The U.S. dollar regained traction on Tuesday after losing more than 1% the previous day as investors anticipated more clarification on the UK's budget plan while misleading stories regarding the Bank of England's proposal to suspend quantitative tightening added to uncertainty. Meanwhile, the dollar is supported by rising interest rates and a weaker global growth outlook. Traders in China were also digesting statements from U.S. Secretary of State Antony Blinken. According to a U.S. official, China has decided to seize Taiwan on a "far speedier timeframe" than previously expected. Finally, the risk gauge, the S&P 500 futures, is up around 1.70% so far, while Asian indices are up 1.20% to 1.80%, powered by a resurgence in Chinese stocks.

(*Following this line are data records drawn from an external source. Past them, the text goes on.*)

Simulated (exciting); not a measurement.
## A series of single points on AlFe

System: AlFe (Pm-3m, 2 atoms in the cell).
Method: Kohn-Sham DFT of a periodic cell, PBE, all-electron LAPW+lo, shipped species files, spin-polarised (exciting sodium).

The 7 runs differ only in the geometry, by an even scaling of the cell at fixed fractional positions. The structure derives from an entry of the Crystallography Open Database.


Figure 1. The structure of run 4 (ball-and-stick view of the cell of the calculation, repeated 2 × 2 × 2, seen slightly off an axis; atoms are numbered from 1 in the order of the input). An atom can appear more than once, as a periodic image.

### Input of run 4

The Euro gave up its gains early today after it advanced 1.22% yesterday. As a result, the common currency dropped from a near two-week high as investor sentiment was impacted by news that a quantitative tightening delay by the Bank of England was 'inaccurate.' In other news, the European Central Bank is set to raise interest rates by 75 basis points at its October meeting, despite the fact that a recession is looming. Both Bundesbank President Nagel and Dutch Central Bank Chief Knot stated that quantitative tightening should begin soon. Furthermore, Vice-President de Guindos stated last week that the central bank is prepared for a technical recession accompanied by rising inflation.
The British Pound fell on Tuesday after climbing 1.7% the day before as the Bank of England shattered hopes for another delay in the sale of government bonds. According to the news, the Bank of England was set to push out the start of its government bond sales from the planned date of October 6th to the latest anticipated date of October 31st. Meanwhile, markets are still digesting the repeal of nearly all of the tax cuts outlined in the mini-Budget. The company tax will climb to 25% from 19% next year, while the basic rate of income tax will continue at 20% eternally until circumstances allow it to be reduced, and the energy price guarantee will remain unchanged between now and April of next year.
The Japanese Yen has continued to fall today and is currently down 0.11% for the day. The increased risk appetite resulted from a big overnight surge on Wall Street, as robust earnings reports and the cancellation of proposed tax cuts in the UK raised mood. Additionally, positive corporate outlooks for domestic corporations boosted stocks, with a weaker Yen expected to enhance profitability in export-heavy Japanese industries. However, significant losses in the currency, which dropped to a new 32-year low, fuelled fears of further intervention.
The Canadian dollar rose more than 1.2% from a two-year low after the third-quarter Business Outlook Survey report. The report revealed that inflation expectations remain high, with 77% of firms expecting price growth to remain above 3% for the next two years, bolstering the case for additional rate hikes by the Bank of Canada. The Bank of Canada hiked its benchmark rate by 75 basis points in September, and markets anticipate another 50 basis point increase to 3.75% at its October 26th meeting. Inflation predictions among businesses increased to 7.11% in Q3 from 6.82% in Q2, with the CPI expected to be 5.22% in two years. According to the report, the majority of consumers foresee a recession in the next 12 months. In today's session, the Loonie has given up some of its gains due to the resurgence of dollar strength. Housing starts, and broader market news will provide new momentum going ahead for the day.
The Mexican Peso rose for the third time in four days, benefiting from a lower global risk environment as U.S. Treasury yields fell and 98% of S&P 500 companies rose. More of UK Prime Minister Liz Truss' unfunded tax cuts were overturned, providing relief to risk assets around the world. Also, according to a London-based trader, most investors still favor buying the Peso because the combination of high carry and moderate volatility is quite appealing. In today's session, the Peso appears to be losing ground against the greenback. Due to the lack of important economic news, the Peso is at the mercy of the dollar and broader market sentiments throughout the day.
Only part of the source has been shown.